The UK Serious Fraud Office (SFO) Wednesday announced Southwark Crown Court’s sentencing of two company directors to 11 years’ imprisonment on charges of conspiracy to defraud and misconduct in a green investment scheme.

Andrew Skeene and Omari Bowers, former directors of Global Forestry Investments, encouraged investors to invest in three Brazilian teak tree plantations. They falsely claimed that the investments were “secure, well-managed, ethical” and would protect the Amazon rainforest and support local communities.

The investment scheme defrauded more than 2,000 investors of their savings and pensions and collected approximately £37 million of investments. The SFO also revealed that the two men used the investments to enrich themselves. They collectively withdrew around £750,000 in cash from the investments and spent a further £2 million on retail, luxury and entertainment.

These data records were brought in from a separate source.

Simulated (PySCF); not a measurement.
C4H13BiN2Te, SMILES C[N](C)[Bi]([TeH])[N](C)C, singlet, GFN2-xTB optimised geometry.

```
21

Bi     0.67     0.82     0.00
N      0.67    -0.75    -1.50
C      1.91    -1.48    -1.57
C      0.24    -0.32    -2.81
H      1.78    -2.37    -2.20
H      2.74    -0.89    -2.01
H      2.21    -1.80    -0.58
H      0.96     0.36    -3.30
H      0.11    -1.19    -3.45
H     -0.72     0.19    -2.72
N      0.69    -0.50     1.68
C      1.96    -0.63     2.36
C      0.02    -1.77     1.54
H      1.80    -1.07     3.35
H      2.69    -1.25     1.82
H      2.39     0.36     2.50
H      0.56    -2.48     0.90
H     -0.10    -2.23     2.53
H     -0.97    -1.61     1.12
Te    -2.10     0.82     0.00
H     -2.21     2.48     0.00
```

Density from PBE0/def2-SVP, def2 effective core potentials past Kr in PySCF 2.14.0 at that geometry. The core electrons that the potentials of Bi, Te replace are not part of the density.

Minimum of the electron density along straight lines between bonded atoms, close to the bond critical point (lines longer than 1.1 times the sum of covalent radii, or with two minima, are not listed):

In May, the SFO secured the directors’ convictions by a jury trial in Southwark Crown Court for fraud and misconduct committed in the process of winding up the investment company.

Judge Jeffrey Pegden QC highlighted the “serious detrimental impact” of the scheme on investors, including some of them not being able to retire, resulting in their “prolonged distress and mental anguish.”

Over the rest of the year, the SFO will prosecute 18 defendants in six cases for alleged fraud valued at more than £500 million.